Slavery

Slavery, coerced labour, and the development of industrial capitalism in Britain

This HWO article accompanies Mark Harvey’s new History Workshop Journal article “Slavery, Indenture, and the Development of British Industrial Capitalism”, which is available on free access until 30 March 2020.

There is a national identity myth that Great Britain freed itself from the moral taint of slavery when it emancipated all British-owned slaves in 1834, a process finally completed in 1838 with the ending of ‘apprenticeship’. The celebration of abolitionists such as Wilberforce even lends credit to global moral leadership. Yet, by 1860, the British economy was more dependent on slave labour than it ever had been, and on an unprecedented scale. A flagship of the industrial revolution, the Lancashire mills and their 465,000 textile workers, was entirely reliant on the labour of three million cotton slaves in the American Deep South.

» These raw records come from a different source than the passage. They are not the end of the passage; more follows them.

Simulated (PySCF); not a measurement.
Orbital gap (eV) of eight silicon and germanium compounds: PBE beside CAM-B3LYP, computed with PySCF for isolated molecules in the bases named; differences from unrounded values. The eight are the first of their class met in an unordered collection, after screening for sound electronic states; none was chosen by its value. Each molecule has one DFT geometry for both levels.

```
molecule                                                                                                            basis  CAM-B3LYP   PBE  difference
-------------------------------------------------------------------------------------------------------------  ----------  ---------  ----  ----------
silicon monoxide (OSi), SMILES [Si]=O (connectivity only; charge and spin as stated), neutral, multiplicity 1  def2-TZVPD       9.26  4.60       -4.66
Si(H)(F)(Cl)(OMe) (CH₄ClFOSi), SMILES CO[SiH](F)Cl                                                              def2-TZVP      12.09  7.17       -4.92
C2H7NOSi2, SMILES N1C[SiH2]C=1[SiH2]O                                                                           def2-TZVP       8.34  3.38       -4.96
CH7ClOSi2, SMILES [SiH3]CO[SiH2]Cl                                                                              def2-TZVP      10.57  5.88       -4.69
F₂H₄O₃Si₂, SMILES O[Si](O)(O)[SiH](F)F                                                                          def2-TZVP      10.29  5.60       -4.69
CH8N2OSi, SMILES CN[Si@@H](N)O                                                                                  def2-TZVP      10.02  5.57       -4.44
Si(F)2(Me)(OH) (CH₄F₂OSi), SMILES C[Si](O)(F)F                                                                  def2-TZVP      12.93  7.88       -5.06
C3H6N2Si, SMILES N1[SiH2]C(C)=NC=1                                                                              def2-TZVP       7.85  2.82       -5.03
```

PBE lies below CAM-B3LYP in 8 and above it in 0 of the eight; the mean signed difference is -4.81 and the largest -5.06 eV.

A related myth holds that the industrial revolution, a new stage of capitalism, was characterised by a market logic of capital growth dependent on free wage labour, in which exchange came to dominate and constitute ‘the economy’, driving out archaic forms of coercion, whether of slavery or serfdom. In this myth, an abstract concept of ‘The Economy’ emerged in which all economic activity is mediated by market exchanges. Yet, regardless of the coercive laws that governed ‘free’ wage labour in the metropolis, British industrial capitalism spawned and relied on novel forms of bonded labour, displacing millions into varied regimes of exploitation not only in its thriving ex-slave colonies but across the globe. The industrial proletariat had as its counterpart labour forces controlled and displaced outside the logic of freely entered into market exchanges. The abstract logic of a market-exchange capitalist economy is thus fundamentally challenged by the histories of slavery and coerced labour generated by the growth of the British industrial economy.

In my article in the new issue of History Workshop Journal, I look at the significance of three commodities connecting slavery and coerced labour regimes of exploitation with the development of metropolitan British industrial capitalism: guns, sugar and cotton. From the mid-eighteenth to the twentieth century, each was entangled with regimes of coerced labour. It was a complex process in which each contributed to this epochal transformation in different ways. I look at how and where commodities are produced, under what regime of labour, and how they then transformed patterns of consumption, especially in the industrialising heartlands. By the end of the nineteenth century, working class diet was transformed by calories from sugar, and Europe was re-clothed in cotton, reducing, although not eliminating wool, silk and linen.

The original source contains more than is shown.